We see that $\alphahat$ is biased as an estimator of $\gammav$ unless either $\Z^\trans \X \betav = \zerov$. This term can be zero in two ways:

If $\betav = 0$. This happens when $\X$ actually has no effect on $\Y$ in the true model, and so can be safely omitted.
If $\Z^\trans \X = \zerov$. This happens when $\X$ is orthogonal to $\Z$.

One way to think about the $\Z^\trans \X = \zerov$ case is as follows: you could incorporate $\X \betav$ into a new residual, $\etav = \resv + \X \betav$ in the model $\Y = \Z \alpha + \etav$. It is no longer the case that $\expect{\etav | \Z}$ is zero, but it is uncorrelated with $\Z$, and so has no effect on the regression. This is an instance where it’s more useful to analyze OLS using the assumption that errors are uncorrelated rather than independent.

TODO: I expanded on this in lecture but did not write it up here. In particular, write out how highly correlated omitted variables are good for prediction but bad for inference.

Homoskedastic residuals

The next assumption is more common in econometrics, and it simply assumes that the residuals all have the same variance.

Homoskedastic residuals assumption

Under the linear expectation assumption, assume additionally that $\var{\res_n \vert \xv_n} = \sigma_\res^2$ for all $\xv_n$; that is, the residual variance is constant.

Such residuals are called “homoskedastic” for “same randomness.”

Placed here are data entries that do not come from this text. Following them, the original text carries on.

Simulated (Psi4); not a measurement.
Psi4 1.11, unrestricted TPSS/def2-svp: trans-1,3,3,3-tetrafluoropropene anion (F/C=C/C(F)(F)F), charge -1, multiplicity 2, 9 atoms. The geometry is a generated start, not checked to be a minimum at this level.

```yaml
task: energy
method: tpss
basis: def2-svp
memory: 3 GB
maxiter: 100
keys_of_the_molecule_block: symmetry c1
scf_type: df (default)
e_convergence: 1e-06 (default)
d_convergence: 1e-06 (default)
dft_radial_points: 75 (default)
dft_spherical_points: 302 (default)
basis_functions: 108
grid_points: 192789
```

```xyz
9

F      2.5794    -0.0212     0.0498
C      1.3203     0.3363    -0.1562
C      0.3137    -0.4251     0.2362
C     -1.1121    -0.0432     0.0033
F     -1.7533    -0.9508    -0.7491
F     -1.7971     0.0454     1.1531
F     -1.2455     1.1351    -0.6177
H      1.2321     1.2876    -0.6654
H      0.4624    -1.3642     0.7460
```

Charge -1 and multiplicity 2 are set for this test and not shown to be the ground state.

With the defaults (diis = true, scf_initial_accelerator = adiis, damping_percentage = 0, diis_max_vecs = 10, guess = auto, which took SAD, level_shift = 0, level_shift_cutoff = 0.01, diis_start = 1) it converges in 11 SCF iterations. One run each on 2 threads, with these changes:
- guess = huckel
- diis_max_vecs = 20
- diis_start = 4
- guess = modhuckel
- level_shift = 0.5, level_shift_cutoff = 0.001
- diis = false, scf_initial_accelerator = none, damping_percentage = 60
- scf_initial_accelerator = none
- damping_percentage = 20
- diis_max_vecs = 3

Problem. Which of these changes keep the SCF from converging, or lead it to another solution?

Variance under homoskedastic residuals

The homoskedastic residuals assumption leads to a particularly simple form for the covariance of $\betavhat$, which is more complicated under heteroskedasticity. Using our result above,

\[ \begin{aligned} \cov{\betavhat \vert \X} ={}& \expect{\left( \betavhat - \betav\right) \left( \betavhat - \betav\right)^\trans \vert \X} \\={}& \expect{\left( (\X^\trans \X)^{-1} \X^\trans \resv \right) \left( (\X^\trans \X)^{-1} \X^\trans \resv \right)^\trans \vert \X} \\={}& (\X^\trans \X)^{-1} \X^\trans \expect{\resv \resv^\trans \vert \X} \X (\X^\trans \X)^{-1} \\={}& (\X^\trans \X)^{-1} \X^\trans \sigma^2_\res \id \X (\X^\trans \X)^{-1} \\={}& \sigma^2_\res (\X^\trans \X)^{-1} \X^\trans \id \X (\X^\trans \X)^{-1} \\={}& \sigma^2_\res (\X^\trans \X)^{-1}. \end{aligned} \]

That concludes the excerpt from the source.